It should be noted that researchers are still working on the design of LUT-based soft multipliers. For a review of recent work, you can refer to this open access paper: "Array Multipliers for High Throughput in Xilinx FPGAs with 6-Input LUTs" by E. George Walter, published in the journal, Computers. The paper also presents an advanced LUT-based multiplier. Such designs are beyond the scope of this article, but we will review a basic LUT-based multiplier structure that can be automatically inferred from a multiplication operator (*) by the synthesis tool [1].

An Efficient Design Must Consider the FPGA’s Logic Fabric

There are numerous structures, with different complexities and delays, that can be used to implement a binary multiplier. For example, when multiplying the two four-bit numbers shown in Figure 1, we can use logic gates to generate the partial products and then add them together to find the product.

Such implementations are possible, but they are not necessarily efficient because they don’t make use of the special logic fabric available in the FPGA. The Xilinx configurable logic block (CLB) incorporates a fast carry chain that allows for the implementation of efficient multipliers. In the rest of this article, we’ll first review the basic CLB structure and then we’ll see how this structure can lead to an efficient multiplier.

Figure 1. Multiplication of two four-bit numbers. Image courtesy of RTL Hardware Design.

The CLB Structure of Early Virtex Devices

Each CLB consists of slices, and a slice is composed of smaller units. For example, in older Xilinx technology, a slice consists of two of the circuits shown in Figure 2. Note that this circuit is a simplified version of the real implementation. The circuit is designed to achieve fast implementations of certain arithmetic functions such as addition and multiplication.

Figure 2. The simplified structure of half a slice.

Let’s see how the circuit of Figure 2 can be used to implement arithmetic functions efficiently.

Implementing Addition

In a previous article, I explained how to use VHDL components to create a neat hierarchical design. In that article, we saw that to add two n-bit numbers, we can use a cascade of n full adders (FAs).

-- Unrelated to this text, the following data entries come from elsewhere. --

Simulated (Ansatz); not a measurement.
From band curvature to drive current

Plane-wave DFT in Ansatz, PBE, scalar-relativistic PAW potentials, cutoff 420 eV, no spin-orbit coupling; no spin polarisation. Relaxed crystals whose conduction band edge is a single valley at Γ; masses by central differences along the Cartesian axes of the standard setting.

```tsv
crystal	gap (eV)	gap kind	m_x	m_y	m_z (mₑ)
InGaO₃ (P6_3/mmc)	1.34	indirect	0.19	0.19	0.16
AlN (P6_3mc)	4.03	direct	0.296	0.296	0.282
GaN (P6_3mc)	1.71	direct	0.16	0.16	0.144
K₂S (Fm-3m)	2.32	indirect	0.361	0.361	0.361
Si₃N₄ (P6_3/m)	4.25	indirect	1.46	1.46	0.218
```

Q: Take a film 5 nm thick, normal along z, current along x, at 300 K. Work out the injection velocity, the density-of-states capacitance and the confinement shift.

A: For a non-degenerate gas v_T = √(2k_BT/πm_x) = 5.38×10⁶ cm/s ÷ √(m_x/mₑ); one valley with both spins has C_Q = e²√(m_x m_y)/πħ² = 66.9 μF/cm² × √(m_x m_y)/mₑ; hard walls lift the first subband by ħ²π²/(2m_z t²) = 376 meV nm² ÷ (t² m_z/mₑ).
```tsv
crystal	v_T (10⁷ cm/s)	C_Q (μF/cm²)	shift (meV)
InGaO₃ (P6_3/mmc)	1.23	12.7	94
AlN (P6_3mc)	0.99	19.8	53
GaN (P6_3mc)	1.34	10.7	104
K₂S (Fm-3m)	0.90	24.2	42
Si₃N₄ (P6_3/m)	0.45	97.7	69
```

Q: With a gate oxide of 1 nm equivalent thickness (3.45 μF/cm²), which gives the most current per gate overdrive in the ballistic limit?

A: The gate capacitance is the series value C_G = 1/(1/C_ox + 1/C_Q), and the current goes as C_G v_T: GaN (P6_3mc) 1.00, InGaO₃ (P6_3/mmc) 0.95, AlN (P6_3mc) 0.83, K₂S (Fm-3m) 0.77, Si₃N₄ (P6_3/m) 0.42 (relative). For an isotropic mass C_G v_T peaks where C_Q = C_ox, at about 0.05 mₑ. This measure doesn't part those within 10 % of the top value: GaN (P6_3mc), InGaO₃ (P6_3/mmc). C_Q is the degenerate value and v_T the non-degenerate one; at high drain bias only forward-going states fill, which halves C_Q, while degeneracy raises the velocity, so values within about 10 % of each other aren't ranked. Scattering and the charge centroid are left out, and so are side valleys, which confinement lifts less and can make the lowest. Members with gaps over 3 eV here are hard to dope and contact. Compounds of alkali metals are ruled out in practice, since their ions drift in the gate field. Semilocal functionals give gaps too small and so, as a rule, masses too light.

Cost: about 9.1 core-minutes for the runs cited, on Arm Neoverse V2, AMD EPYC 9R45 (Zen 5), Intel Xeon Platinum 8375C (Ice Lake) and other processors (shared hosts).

The truth table for generating the sum and carry outputs of an FA is given in Table 1. The table also shows the values for another signal, $$P_i = A_i \oplus B_i$$, which we'll discuss in a minute.

Table 1

Here, $$A_i$$ and $$B_i$$ are the digits of the ith column of addition and $$C_i$$ is the carry produced by the previous column. Adding these three bits gives a sum, $$S_i$$, and a carry $$C_{i+1}$$. $$C_{i+1}$$ will be added to the digits of the next bit position. Based on the truth table, we obtain the following expressions:

$$S_i = A_i \oplus B_i \oplus C_i$$

$$C_{i+1} = ( A_i \oplus B_i ) C_i + A_i B_i$$

To implement these two expressions using the circuit of Figure 2, we first realize the expression $$P_i = A_i \oplus B_i$$ using the look-up table of Figure 2. The LUT has four inputs and can implement any four-input logic function. Now, we have

$$S_i = P_i \oplus C_i$$

$$C_{i+1} =P_i C_i+A_i B_i$$

As you can see, the XOR gate of Figure 2 implements the sum equation (one of its inputs comes from the LUT ( $$P_i$$ ) and the other input comes from the carry produced by the previous bit position).

To implement the carry equation, note that when $$P_i = 1$$, we have $$C_{i+1}=C_i$$. You can verify this from the above truth table. Also, when $$P_i = 0$$, $$C_{i+1} = A_i = B_i$$. In Figure 2, when the output of the LUT is high ( $$P_i = 1$$ ), the multiplexer will pass the input carry, $$C_{in}$$, to $$C_{out}$$. When $$P_i = 0$$, the output of the AND gate must be equal to either $$A_i$$ or $$B_i$$.

It should be noted that we could actually implement addition without even using the AND gate in the circuit of Figure 2. The AND gate is mainly used to facilitate implementing multiplication, which will be discussed in the next section.

With the explained configuration, the circuit of Figure 2 can implement an FA. This one-bit addition can be extended to n-bit addition by cascading FAs. Note that the carry logic uses dedicated circuitry to speed up carry propagation.

Implementing Multiplication

Interestingly, the carry logic incorporated in a slice can be used to efficiently implement multiplication too. Consider the 4-bit by 2-bit multiplication below:

The least significant bit of the product can be obtained simply by ANDing $$a_0$$ and $$b_0$$. Let’s consider the third bit of the product, i.e., $$y_2$$. To obtain this bit, we should add $$a_2 b_0$$, $$a_1 b_1$$, and the carry from the previous column. It seems that the Xilinx carry logic can be used to implement this FA. We’ll see that the Xilinx logic fabric has more than this to offer. And a more efficient implementation can be achieved by means of the four-input LUT and the AND gate (see Figure 2).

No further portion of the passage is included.